Document number: P1679R3
Date: 2020-06-13
Project: WG21, Library Working Group
Authors: Wim Leflere wim.leflere@gmail.com, Paul Fee paul.f.fee@gmail.com

string contains function

1. Abstract

This paper proposes to add member function contains to class templates basic_string and basic_string_view. This function checks, whether or not a string contains a given substring.

2. History

2.1. R3

Small wording update based on LWG feedback
Rephrased case sensitivity section
Feature test macro added

2.2. R2

Small wording update based on LWG feedback

2.3. R1

Wording added
Made all functions constexpr, after std::string was made constexpr 1
Merged content from P1657R0 2

2.4. R0

Initial version

3. Motivation

Checking, whether or not a given string contains a given substring is a common task, that is missing from the standard library.

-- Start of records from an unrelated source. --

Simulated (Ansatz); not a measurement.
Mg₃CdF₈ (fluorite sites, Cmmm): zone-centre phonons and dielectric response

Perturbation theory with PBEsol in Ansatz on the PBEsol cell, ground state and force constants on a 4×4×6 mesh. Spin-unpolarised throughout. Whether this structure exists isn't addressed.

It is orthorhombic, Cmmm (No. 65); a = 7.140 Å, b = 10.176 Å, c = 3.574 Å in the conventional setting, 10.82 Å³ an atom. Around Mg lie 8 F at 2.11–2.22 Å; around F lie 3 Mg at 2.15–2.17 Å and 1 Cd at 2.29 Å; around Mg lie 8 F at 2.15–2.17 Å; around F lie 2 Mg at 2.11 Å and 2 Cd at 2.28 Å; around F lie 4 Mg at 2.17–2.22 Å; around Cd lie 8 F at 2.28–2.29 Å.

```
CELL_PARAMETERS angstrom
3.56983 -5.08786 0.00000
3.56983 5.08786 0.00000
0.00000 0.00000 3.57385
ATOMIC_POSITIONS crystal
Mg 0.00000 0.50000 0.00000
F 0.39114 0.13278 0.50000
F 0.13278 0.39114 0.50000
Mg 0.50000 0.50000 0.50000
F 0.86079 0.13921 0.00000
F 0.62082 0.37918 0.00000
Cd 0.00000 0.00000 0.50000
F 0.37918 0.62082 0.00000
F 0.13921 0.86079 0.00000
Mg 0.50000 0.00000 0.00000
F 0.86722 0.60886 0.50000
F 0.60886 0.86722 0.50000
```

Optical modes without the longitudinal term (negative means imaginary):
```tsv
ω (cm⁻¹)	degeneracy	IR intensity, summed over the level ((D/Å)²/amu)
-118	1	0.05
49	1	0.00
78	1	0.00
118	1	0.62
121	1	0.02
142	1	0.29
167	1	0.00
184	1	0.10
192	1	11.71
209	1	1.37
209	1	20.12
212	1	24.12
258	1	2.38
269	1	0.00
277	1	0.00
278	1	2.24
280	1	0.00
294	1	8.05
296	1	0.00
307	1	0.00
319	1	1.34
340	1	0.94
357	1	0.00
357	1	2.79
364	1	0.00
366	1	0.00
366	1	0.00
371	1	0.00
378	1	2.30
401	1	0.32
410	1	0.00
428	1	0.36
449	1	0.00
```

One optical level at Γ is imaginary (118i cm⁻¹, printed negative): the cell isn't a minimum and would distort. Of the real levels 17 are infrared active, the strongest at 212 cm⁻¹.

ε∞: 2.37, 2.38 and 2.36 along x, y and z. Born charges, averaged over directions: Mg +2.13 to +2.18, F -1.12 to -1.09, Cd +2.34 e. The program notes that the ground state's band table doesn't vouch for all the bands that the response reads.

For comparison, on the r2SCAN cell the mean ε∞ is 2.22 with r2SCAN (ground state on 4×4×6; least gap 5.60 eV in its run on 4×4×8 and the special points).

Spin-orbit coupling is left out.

3.1. Other (standard) libraries

Standard libraries of many other programming languages include routines for performing such a check, for example:

And so on.

Also, some C++ libraries (other than the standard library) that implement a string type include such methods. For example, Qt library has classes QString 7 and QStringRef (analogous to std::string_view) which have contains member functions.

C++ will be easier to teach to people coming from other languages as they may already be familiar with the contains method in the other language's string class.

3.2. Existing substring checks

A range of options exist for substring checking.

std::string haystack = "no place for needles";

Using the C library:
if (strstr(haystack.c_str(), "needle"))

Using the C++ standard library:
if (haystack.find("needle") != std::string::npos)

Using Boost algorithms library 8:
if (boost::contains(haystack, "needle"))

The proposed changes would provide a concise, unambiguous method for substring checking in which the intent is clearly expressed.
if (haystack.contains("needle"))

3.3. Why not find != npos?

The 'standard' 9 way of checking if a string contains a substring is to use the find member function.

if (str.find(substr) != std::string::npos)
    std::cout << "found!\n";

But using find requires that one extra step of thinking when writing it.
You're trying to do something positive (check if contains) but you have to do something negative (check inequality).

And one extra step when reading the code.
Are we looking for the actual position? Or checking if the string contains a substring? Or checking if the string doesn't contain a substring?

A contains member function would make the intention of the programmer more clear and make the code more readable.

if (str.contains(substr))
    std::cout << "found!\n";

The proposed change would improve teachability of C++ for beginners as the contains function better matches the intention of the programmer. And because it is a simpler construct to write and remember than using find.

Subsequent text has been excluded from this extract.